Anyway, the video matches the tone of the song: there’s a persistent feeling of wrongness about it that makes it deliciously disturbing. I do have to say that even though I thought the main actresses (Lee Som as the main character and Han Bo Bae as her blind sister) did a phenomenal job, I was disappointed that none of the Brown Eyed Girls—who have repeatedly proven themselves to be perfectly competent actresses—were in the video. I guess they were short on time filming “Sixth Sense.”
Was there a storyline? If so, did it make sense?

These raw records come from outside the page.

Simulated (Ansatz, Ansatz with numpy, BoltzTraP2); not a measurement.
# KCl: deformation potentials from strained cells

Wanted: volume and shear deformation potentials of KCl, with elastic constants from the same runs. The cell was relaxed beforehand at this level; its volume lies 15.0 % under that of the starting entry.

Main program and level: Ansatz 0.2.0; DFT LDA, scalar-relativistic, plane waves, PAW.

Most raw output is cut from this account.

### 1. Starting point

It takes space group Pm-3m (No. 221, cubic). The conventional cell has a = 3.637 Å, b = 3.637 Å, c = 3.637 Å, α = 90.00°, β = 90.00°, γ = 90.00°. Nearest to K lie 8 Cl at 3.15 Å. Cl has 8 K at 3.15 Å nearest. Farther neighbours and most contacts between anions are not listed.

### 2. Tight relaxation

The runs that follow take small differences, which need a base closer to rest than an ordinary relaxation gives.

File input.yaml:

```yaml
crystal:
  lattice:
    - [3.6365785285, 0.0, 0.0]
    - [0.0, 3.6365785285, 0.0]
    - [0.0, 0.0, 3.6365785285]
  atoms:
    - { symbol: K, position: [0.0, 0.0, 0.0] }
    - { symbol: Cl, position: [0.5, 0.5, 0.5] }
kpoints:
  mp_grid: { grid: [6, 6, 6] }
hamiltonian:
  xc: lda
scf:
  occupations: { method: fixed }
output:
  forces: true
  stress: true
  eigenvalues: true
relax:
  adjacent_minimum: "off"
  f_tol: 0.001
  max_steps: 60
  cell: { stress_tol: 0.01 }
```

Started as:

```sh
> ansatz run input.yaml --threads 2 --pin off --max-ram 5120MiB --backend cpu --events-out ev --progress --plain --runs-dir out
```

The literal interpretation:
This woman, played by Lee Som, and her husband live together with the woman’s blind (? I think? Though that doesn’t explain why she puts a tie over her eyes) younger sister, played by Han Bo Bae. (In addition to being blind, the sister might also have some other kind of developmental disability; the music video isn’t quite clear on this.) One day, the blind sister gets bored and starts being awkward, sliding up into bed with the woman and touching her husband’s face while they sleep.The symbolic interpretation—one of many, I’m sure:
I’d be really freaked out by people touching me in my sleep, too.
The woman is understandably alarmed, but I like that she doesn’t immediately yell at her sister. Instead, she kind of watches her and broods.
She amasses evidence in her mind that her sister is trying to, what, usurp her marriage? Flirt with her husband? Take over the woman’s life? The fact that her husband seems to allow the little touches make it worse for the woman. She stays up late at night, and her sister wanders like a ghost outside of their room. Her sister plays in the closet and rubs her face against their clothes. Then her sister gets some makeup and tries to put it on.
The operative word there being “tries.”
And for the woman it’s the last straw. It’s like her sister is flaunting how womanly, how sexy and desirable, she could be, like she’s trying to take over the woman’s place—and the woman just snaps. She drags her struggling sister to the bathroom, locks the door, and shoves her in the shower. And when that’s not enough to get the makeup off, she dumps her in the bathtub (which her husband had previously filled for no apparent reason).
Bath time is so much fun!
To me, it seems like there’s a moment when the woman is seriously considering drowning her sister, but others may not see that. At any rate, her sister puts her hand on her arm, which pulls the woman back to reality, and she collapses back onto the floor, looking shellshocked. The End.
The woman and her husband have recently broken up, but she still feels like she’s living with a memory of him. She can’t get over him and move on, no matter how hard she tries. The “sister” character is a representation of how the woman feels on the inside: blindly trying to deal with her mixed emotions in a childlike way while still cherishing her memories of him (as represented by her inner self still touching him and his things).There are also lots of possible interpretations regarding makeup, like maybe the woman wants to be clean and pure like her inner self, while her inner self wants to grow up and wear makeup, and she has to try to come to terms with these conflicting sides of herself.
She was clearly just on the lookout for a portal to Narnia.
In the end, the two “sides” of herself battle it out but can’t come to any sort of conclusion. I believe the lyrics tend to support this one (the singer is asking her friend why she can’t forget the man with whom she has just gone through a difficult breakup).
Was the dance cool and distinctive?
No dance, alas. BEG was probably too busy with the choreography for “Sixth Sense.”
Do the members look good?
The Brown Eyed Girls are not in this. However, the main couple looks good, and the blind sister looks convincingly childlike. I’d suggest she get a new makeup artist, though.
Which member stood out the most?
I’m going to have to give it to Lee Som, who plays the conflicted main character. I could really feel her confusion/jealousy at her situation.
Do you like it enough to buy the song?
No, unfortunately. If I did, I think that whenever I heard this song, I would think of the music video and be a little creeped out.
Any ending thoughts?
Man, how awesome are the Brown Eyed Girls at putting out two music videos with interesting storylines and so many possible interpretations in such a short timeframe?
“Note to self: putting makeup on incorrectly in Korea is a drowning offense.”